The story of Cde Tendai Chikomba
I JOINED the liberation struggle in 1976 as a war collaborator soon after the bombing of Nyadzonia on August 9 the same year.
I was staying in Honde Valley in a Protected Village, Chisuko Two, following our relocation from Chikomba, my home area.
What aroused my interest to participate in the liberation struggle was that on the evening of August 9, we witnessed a convoy of Rhodesian military trucks coming from Mozambique on their way to Mutare.
The sight of the convoy instilled so much fear among the villagers, but I personally thought the Rhodesians were on a routine patrol.
The Rhodesian soldiers had crossed the Rwera River through the makeshift bridge which they destroyed soon after crossing that tributary to Pungwe River.
It was later reported that Morrison Nyati, who had betrayed his comrades at Nyadzonia, was also in that convoy.
We learned the following morning from Radio Maputo that Nyadzonia had been bombed and I feared for the life of my brother who had recently crossed the border to join ZANLA forces following harassment by Rhodesian soldiers.
I was inspired by the Nyadzonia attack, together with my brother Nyasha, my cousin brothers, the late December Chikomba, Andrew Chikomba and Nicholas Chikomba, to join the liberation struggle as war collaborators because we were young and had been told by freedom fighters that we could not go for military training.
I was in Grade Seven at Chisuko Primary School and our main role was to source information on the movements of the enemy, the Rhodesian forces, and organise food for vanamukoma, as the freedom fighters were known.

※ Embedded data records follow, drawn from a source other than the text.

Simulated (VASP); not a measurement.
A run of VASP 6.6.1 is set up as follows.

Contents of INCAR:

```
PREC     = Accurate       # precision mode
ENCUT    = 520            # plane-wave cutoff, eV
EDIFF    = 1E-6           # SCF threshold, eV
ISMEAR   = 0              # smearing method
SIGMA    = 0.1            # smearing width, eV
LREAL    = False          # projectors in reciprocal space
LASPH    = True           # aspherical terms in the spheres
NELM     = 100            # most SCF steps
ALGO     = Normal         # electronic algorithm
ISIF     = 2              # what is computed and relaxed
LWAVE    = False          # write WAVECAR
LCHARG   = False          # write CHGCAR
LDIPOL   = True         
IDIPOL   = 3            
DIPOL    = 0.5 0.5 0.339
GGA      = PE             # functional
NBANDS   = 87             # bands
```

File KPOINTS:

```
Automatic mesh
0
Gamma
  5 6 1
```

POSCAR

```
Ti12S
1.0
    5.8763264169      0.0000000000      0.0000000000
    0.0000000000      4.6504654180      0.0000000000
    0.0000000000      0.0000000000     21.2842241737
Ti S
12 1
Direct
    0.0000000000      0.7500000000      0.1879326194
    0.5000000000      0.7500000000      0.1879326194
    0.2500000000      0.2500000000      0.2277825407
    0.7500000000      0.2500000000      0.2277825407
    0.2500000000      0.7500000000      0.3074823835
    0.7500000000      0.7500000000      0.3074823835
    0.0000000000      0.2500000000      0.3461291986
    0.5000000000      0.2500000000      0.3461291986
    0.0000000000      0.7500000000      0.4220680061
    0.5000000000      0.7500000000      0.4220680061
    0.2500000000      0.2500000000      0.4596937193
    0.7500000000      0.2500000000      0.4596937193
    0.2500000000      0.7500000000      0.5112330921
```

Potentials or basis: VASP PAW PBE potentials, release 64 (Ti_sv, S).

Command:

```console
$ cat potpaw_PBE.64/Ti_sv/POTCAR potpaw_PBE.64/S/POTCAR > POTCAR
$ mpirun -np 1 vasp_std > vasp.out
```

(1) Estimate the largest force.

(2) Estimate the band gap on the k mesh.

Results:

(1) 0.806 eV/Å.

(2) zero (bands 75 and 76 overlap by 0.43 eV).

As young people, we had the advantage of delivering information and goods to guerillas without any suspicion.
Sometimes we would carry letters between comrades and local businessmen hidden in the hems of our clothes.
I worked with Cdes Mabhunu Muchapera, Chachu, Jongwe and Sorry Zivanai.
One incident which is still fresh in my mind happened in 1978.
It was the attack of the Pfumo Revanhu soldiers at Chisuko Two Protected Village.
Prior to the attack, my fellow collaborators and I had delivered a message to the freedom fighters from the elders who wrote complaining about the harassment by the infamous Auxiliary forces popularly known as madzakutsaku.
When they came, most of them were from our area and some were even relatives who claimed to be helping us from ‘terrorists’, the freedom fighters.
They were also infamous for coming to operate in their home areas, settling old scores in the process.
Their presence was followed by a reign of terror.
They did all evils from raping girls, beating anyone suspected to be associating with the ZANLA forces, to killing our cattle for their regular feasting.
After a week, word came from the ZANLA forces that no one was supposed to be outside the Protected Village before 6am.
I vividly remember that it was in December, during school holidays.
I woke up in the morning and hastily took a bath because I was late for work at Katiyo Tea Estates.
Rhodesian tea farmers relied on cheap child labour.
I used to join other school children from my village to work on tea estates to raise school fees.
Work on the tea estate was slavery indeed because we were poorly rewarded for our hard work but we had no choice because our parents had a lot of taxes to pay, a method to keep them poor and loyal to the British colonial imperialists.
Our huts were a few metres from the main gate, which was mostly locked and only opened when the Rhodesian soldiers would be crossing to Protected Village One.
It was around 6am, just before I left for work, when I saw Abel Muzorewa’s soldiers known as madzakutsaku clad in their green uniforms.
There were more than 15 and in a jovial mood as always when they patrolled the Protected Villages.
I rushed into our kitchen hut to inform my mother who told me to stay in the hut until they left.
I could clearly see all their movements from our hut.
They stopped at the gate when they saw a letter which was tied to the gate.
The letter was a warning message from the freedom fighters to the Auxiliary forces to stop harassing innocent civilians.
The poorly trained Auxiliary forces all gathered to read the pinned letter.
Unaware to them the comrades were watching all their movements and ready to attack.
Suddenly we heard gunshots.
I panicked at first because I thought it was the Auxiliary forces who were firing.
It was in fact the Auxiliary forces under attack from vanamukoma.
The attack lasted for about 10 minutes and I was thrilled to see madzakutsaku running like headless chickens.
It was indeed a surprise and successful attack as the ZANLA guerillas managed to kill most of them.
Rhodesian reinforcement of armoured cars and more ammunition came after about an hour.
They broke our doors which they used as stretcher beds to ferry their dead and the injured.
The whole village was force-marched to the scene where we were all thoroughly beaten by Rhodesian soldiers.
That account proved beyond reasonable doubt to me the military intelligence of the ZANLA freedom fighters, when they managed to use the pinned letter as bait to group the Auxiliary forces so as to wipe them out in broad daylight.
Vanamukoma, typical of guerillas, disappeared without any casualties.